Regarding games, it’s sometimes not easy to know what exactly constitutes a “game”. For example, Scratch, Minecraft, even Mathletics, could all be considered to be “game-like” but are incredibly valuable learning environments that we actively promote and support. For example, a game like The Room requires a high level of problem solving and lateral thinking skills. Games like Threes! or 2048 involves the use of logic, problem solving and maths. Musyc is a music composition tool that looks very much like a game. There is an app called DragonBox in which the rules are based on the principles of algebra, essentially teaching students to understand algebra through playing the game. I haven’t played Goldrush myself, but I just had a quick look at it in the App Store and it looks like it has quite a few valuable learning aspects to it, including engineering concepts and bridge construction skills (something the students will do much more of in Year 6 next year) and it looks like it needs a lot of thinking, problem solving and logic to play well.

While it’s probably true that some games don’t offer enough learning for the amount of time put into them, I would be vary wary of having a simplistic “games = bad” approach, or to think that games (or game-like environments) cannot help students learn valuable skills. Much of the research around gaming suggests quite the opposite, and that the engagement factor present in most games, as well as the logic and problem solving skills usually required, are in fact exactly the kinds of things we need to be developing in our students.

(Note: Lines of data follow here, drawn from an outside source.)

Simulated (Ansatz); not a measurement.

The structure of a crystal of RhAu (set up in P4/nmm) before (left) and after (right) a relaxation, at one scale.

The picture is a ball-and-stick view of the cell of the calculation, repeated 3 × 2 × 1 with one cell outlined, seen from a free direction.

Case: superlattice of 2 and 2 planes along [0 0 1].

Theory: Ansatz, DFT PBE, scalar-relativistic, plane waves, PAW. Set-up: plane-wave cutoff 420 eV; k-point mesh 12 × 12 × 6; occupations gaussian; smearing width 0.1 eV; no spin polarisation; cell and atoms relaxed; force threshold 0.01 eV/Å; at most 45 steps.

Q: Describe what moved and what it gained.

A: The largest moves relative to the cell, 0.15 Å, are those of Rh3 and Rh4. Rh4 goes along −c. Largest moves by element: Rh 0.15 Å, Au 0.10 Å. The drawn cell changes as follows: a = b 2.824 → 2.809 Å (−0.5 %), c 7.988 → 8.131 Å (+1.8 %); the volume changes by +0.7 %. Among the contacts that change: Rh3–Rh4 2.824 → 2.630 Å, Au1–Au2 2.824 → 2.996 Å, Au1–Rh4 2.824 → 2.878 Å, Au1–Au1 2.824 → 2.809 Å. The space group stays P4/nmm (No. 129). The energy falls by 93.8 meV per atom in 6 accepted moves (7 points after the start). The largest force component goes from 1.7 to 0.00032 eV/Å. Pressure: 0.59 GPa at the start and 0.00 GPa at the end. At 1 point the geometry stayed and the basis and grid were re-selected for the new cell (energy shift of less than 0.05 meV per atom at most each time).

To be clear, I am NOT saying that students should spend all their time playing games. However, the evidence suggests that there is much to be gained by allowing students to spend SOME time with games, particularly games that support worthwhile learning objectives.

I think we could have a whole other discussion about what exactly we mean by the term “game”, what a “game” looks like, and what might constitute using the iPad as “a learning tool”. I suspect the distinction may not be as clear cut as it might first appear. And because every family will have different perspectives on this distinction, this needs to be a conversation that takes place between parents and their child. If you’re unsure about an app, be it a game or anything else, by all means sit down with your child and talk with them about it, ask what they likes about it, what they learns from it, and get them to show you how they use it. As I pointed out at the parent evening, the ultimate decision about iPad use, about what apps are appropriate, about where and how the iPad gets used at home, rests with parents. I repeatedly said to all parents “It’s your house, your child, your iPad, your rules”.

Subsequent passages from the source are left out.